Jump to content
  • Advertisement
Sign in to follow this  
ignotion

Lighting rendering architecture doubt

This topic is 4325 days old which is more than the 365 day threshold we allow for new replies. Please post a new topic.

If you intended to correct an error in the post then please contact us.

Recommended Posts

Good afternon, I'm implementing a shader generator for my engine. This is, given a material i will export a custom shader. This is the "easy" step. The hardest one is when it comes to lighting. I will support 4 kinds of "light". Omni, spot, directional and projectors. I've thought about 2 possibilities when it comes to add lighting to the shaders. 1st, shader explosion: where i generate N (where N can be a very big number) of shaders for each material, each shader handling a case of ilumination. Counting that i'm planning to support several lights, you can see, combinations like: - 1 omni - 1 omni + 1 spot - 1 omni + 1 directional ... - 2 omnis + 2 spot + 1 projector ... and so on. Using this method i will generate tons of shaders and using some kind of mark depending the state of the object i would use one shader or another (i.e: object affected by 1 light or object affected by 5 lights) 2nd, multipass. I've thought i could easily group the lights in different passes, so i could have something like Draw all geometry with: 1 pass ambient + diffuse texture Draw all geometry affected by omni lights (using the omni shaders) 2nd pass omni lights Draw all geometry affected by spot lights (using the spot shaders) 3rd pass spot lights Draw all geometry affected by directional lights (using the directional shaders) 4rd pass directional lights Draw all geometry affected by projector lights (using the projector shaders) 5rd pass projector lights What do you think, i'm a bit lost and i really need help with this? Thanx in advance, Toni

Share this post


Link to post
Share on other sites
Advertisement
The multipass method is a good choice. Moreover I advise to you consider one pass per light. For 2 reasons :

1) you will not have a maximum limit of light count per object
2) you can win a lots of performance by limiting the shader influence due to the light attenuation (by using user-defined clipping plane for example).

Share this post


Link to post
Share on other sites
Guest Anonymous Poster
At my company, we tried the multi-pass approach and found it was too slow in practice, even with all sorts of culling going on. We now use a single-pass approach with a fixed set of lights per shader.

Share this post


Link to post
Share on other sites
ignotion: I've been having the exact same thoughts as you recently. However, I'm not sure you need as many shaders as you may think. To take your example. If you have a shader that can handle 1 omni, 1 directional and 1 spot, you don't need a shader that can handle 1 omni. You can just turn off the two other lights. I realize that this might not be the best solution performance wise, but as long as we are talking simple combinations of primitive lights, I do not believe is problem. You can save alot of shaders at very little cost, as these shaders will not be the bottlenecks anyway. You may still need quite a few shaders, but instead of 64 per special effect (4 omni * 4 directional * 4 spot = 64) you might do with four or five.

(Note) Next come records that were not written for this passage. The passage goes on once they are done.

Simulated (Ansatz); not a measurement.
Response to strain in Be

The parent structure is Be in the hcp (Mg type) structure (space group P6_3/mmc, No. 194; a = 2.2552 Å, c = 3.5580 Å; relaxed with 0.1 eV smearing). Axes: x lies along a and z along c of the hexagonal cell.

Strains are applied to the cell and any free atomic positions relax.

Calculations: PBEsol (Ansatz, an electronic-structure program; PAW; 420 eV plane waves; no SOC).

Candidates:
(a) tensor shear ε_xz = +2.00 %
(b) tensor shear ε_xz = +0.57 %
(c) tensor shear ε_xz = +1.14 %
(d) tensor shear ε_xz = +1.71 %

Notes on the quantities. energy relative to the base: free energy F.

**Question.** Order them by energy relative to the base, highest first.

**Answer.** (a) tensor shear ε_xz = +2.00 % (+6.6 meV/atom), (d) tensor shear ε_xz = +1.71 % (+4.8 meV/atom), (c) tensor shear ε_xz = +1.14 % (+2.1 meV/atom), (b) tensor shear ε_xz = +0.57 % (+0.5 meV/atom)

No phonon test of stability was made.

However, if you plan to start using shadow mapping (or something similar) it is probably a good idea to do a render pass per light from the beginning.

Perhaps I hybrid method could be a good idea. If you do one render pass with all the "simple" lights and after that one render pass per light it might not be such a bad idea.

Best regards,
Per Rasmussen.

Share this post


Link to post
Share on other sites
I like these threads [smile]

I suppose it depends on your API of choice, mine being D3D but I assume similar is possible with OpenGL. You can minimize the combinatorial explosion for the shader code you write using preprocessor tricks - compile time dead-code elimination or old-school #define magic.

By writing a big, generic, shader controlled by compile-time constants you can make your life a lot easier without impacting on the eventual performance of your application. Well, not in my experience anyway [wink]

As for the multi-pass versus "uber shader" I'd highly suggest a compile-time approach. Build/cache your shaders according to the underlying hardware - older hardware might get 1 light per pass (FFP/SM1), mid-range (SM2) might get 2-3 lights per pass and decent hardware (SM3/SM4) might get many more. You should be able to design your code so that you can run-time scale between these.

As for "shader explosion" - you could try running all of the combinations through an automated build process. The compiled binaries for shaders aren't too big so you can ship 100's or 1000's with your game without too much trouble. That obviously means maintaining many many shaders at runtime - but aggressive use of profiling should reveal this as your problem fairly early on. You can then employ the many state-management algorithms to try and reduce the cost or possibly look into rolling similar shaders into dynamically-branched shaders. The latter change is trivial once you have the initial framework set up so costs little to experiment with.

As for the multi-pass approach - a definite good idea and should be fairly dynamic (as described earlier). I wouldn't hard-code passes though, that seems like an unnecessary limitation on hardware capable of branching/looping.

Quote:
we tried the multi-pass approach and found it was too slow in practice
I can understand this, but I would counter with the fact that layering down the Z (and getting free ambient term at the same time) can be a definite advantage of multi-pass. I've received a fairly healthy speed-up by tactically filling the depth buffer before going on to do more complex rendering.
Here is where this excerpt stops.